Lauren leaving her Smallwood Apt for the eveningVanished
BLOOMINGTON, Ind. The distance Lauren Spierer covered on the last night anyone saw her can be walked on a hot day without breaking a sweat, spanned with a decent golf shot and traversed -- it turns out -- without shoes.
That a young woman could disappear -- seemingly off the face of the earth -- from such a small area that was trafficked by people and vehicles even in the wee hours of the morning would seem to defy every probability. Especially in a city that, on the night of June 2 and the early hours of June 3, never really went to sleep.
Yet more than three weeks after a friend said Spierer rounded the corner at 11th Street and College Avenue, the 20-year-old woman with the blinding blonde hair and the rich blue eyes is still missing, vanished not without a trace, but seemingly with very few.

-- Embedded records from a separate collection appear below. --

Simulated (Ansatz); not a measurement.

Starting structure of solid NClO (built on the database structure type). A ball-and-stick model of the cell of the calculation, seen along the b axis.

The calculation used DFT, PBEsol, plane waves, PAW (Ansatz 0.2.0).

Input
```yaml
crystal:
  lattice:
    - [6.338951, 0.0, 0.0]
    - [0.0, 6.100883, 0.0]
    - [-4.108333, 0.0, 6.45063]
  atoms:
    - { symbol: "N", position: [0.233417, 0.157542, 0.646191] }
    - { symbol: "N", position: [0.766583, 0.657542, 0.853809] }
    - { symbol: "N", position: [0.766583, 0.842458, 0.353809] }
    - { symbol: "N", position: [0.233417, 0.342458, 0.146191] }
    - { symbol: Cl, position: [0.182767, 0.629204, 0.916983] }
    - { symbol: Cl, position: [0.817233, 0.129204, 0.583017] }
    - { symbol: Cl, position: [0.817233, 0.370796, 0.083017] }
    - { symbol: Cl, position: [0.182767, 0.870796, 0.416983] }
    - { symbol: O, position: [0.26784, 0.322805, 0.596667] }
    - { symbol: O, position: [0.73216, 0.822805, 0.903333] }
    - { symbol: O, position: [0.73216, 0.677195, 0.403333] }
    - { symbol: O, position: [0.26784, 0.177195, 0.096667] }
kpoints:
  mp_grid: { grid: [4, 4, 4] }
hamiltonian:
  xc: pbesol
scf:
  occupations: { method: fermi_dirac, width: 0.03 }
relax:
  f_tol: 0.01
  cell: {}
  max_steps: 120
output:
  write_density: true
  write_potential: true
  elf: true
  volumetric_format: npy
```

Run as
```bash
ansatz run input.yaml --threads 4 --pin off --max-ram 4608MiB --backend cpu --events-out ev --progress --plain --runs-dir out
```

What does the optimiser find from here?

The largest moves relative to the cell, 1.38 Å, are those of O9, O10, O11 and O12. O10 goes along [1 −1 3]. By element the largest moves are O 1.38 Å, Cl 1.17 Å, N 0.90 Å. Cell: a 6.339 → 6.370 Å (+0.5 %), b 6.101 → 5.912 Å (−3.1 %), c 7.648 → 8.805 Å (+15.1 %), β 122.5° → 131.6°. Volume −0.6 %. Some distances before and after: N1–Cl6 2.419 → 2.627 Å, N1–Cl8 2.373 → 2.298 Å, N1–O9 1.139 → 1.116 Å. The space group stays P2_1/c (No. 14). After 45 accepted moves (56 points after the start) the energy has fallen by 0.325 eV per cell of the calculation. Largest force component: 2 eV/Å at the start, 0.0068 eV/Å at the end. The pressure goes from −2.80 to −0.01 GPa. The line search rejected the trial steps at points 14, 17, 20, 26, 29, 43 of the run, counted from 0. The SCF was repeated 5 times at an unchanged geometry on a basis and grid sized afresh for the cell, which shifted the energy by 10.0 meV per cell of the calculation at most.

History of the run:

The course she followed that last night, it turns out, says much about the rhythms of a college town and of the exuberance of youth. But it also reveals that even in a carefree college town, there are unfriendly faces, dark alleys and hidden corners that, once you take them, there's no going back.
The last available photo of Spierer -- taken in the hallway of her apartment building just a few hours before she was last seen -- captured so much. It's of a college woman going out for the night. She's wearing a white V-neck blouse with butterfly sleeves and black leggings with silver zippers at the ankles. But the feature that is most memorable is her smile. She looks like she's having the time of her life and heading out for a promising evening.
As with so many details, Bloomington police have said very little about the photo -- exactly when it was taken and where they think Spierer was headed at that moment. But what's clear from the accounts of police, friends and others is that, about 12:30 a.m., Spierer left her residence at the decidedly upscale Smallwood Plaza student apartments with a friend named David Rohn, who also lived there.
They walked about 31/2 blocks up to 5 North Townhomes, a row of five townhomes on 11th Street. It would be a hub for much of the evening. Known for its back-to-school block parties and free-flowing alcohol, it was a place where some of her friends had been gathering in the corner residence occupied by, among other people, friend Jay Rosenbaum.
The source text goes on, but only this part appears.